2. PROSAC – method \[4\] that assumes input data points sorted by
quality so sampling can start from the most promising points.
Correspondences for this method can be sorted e.g., by ratio of
descriptor distances of the best to second match obtained from
SIFT detector. *This is method is recommended to use because it
can find good model and terminate much earlier*.
3. NAPSAC – sampling method \[10\] which takes initial point
uniformly at random and the rest of points for minimal sample in
the neighborhood of initial point. This is method can be
potentially useful when models are localized. For example, for
plane fitting. However, in practise struggles from degenerate
issues and defining optimal neighborhood size.

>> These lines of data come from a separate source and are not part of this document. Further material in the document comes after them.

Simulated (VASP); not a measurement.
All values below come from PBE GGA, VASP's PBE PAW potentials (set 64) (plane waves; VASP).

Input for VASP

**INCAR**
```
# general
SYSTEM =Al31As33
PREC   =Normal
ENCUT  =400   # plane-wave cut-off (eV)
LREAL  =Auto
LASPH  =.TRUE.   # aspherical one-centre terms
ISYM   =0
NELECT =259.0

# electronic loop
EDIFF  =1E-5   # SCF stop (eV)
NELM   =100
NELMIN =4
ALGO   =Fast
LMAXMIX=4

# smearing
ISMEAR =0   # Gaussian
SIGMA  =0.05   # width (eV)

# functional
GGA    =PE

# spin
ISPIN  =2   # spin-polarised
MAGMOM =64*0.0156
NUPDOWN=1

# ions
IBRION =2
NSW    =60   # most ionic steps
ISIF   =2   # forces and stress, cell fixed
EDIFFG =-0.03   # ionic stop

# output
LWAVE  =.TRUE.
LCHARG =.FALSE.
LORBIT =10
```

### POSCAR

4. Progressive-NAPSAC – sampler \[2\] which is similar to NAPSAC,
although it starts from local and gradually converges to
global sampling. This method can be quite useful if local models
are expected but distribution of data can be arbitrary. The
implemented version assumes data points to be sorted by quality
as in PROSAC.
2. Score Method. USAC as well as standard RANSAC finds model which
minimizes total loss. Loss can be represented by following
functions:
1. RANSAC – binary 0 / 1 loss. 1 for outlier, 0 for inlier. *Good
option if the goal is to find as many inliers as possible.*
2. MSAC – truncated squared error distance of point to model. *The
default option in framework*. The model might not have as many
inliers as using RANSAC score, however will be more accurate.
3. MAGSAC – threshold-free method \[3\] to compute score. Using,
although, maximum sigma (standard deviation of noise) level to
marginalize residual of point over sigma. Score of the point
represents likelihood of point being inlier. *Recommended option
when image noise is unknown since method does not require
threshold*. However, it is still recommended to provide at least
approximated threshold, because termination itself is based on
number of points which error is less than threshold. By giving 0
threshold the method will output model after maximum number of
iterations reached.
4. LMeds – the least median of squared error distances. In the
framework finding median is efficiently implement with $O(n)$
complexity using quick-sort algorithm. Note, LMeds does not have
to work properly when inlier ratio is less than 50%, in other
cases this method is robust and does not require threshold.
3. Error metric which describes error distance of point to
estimated model.
1. Re-projection distance – used for affine, homography and
projection matrices. For homography also symmetric re-projection
distance can be used.
2. Sampson distance – used for Fundamental matrix.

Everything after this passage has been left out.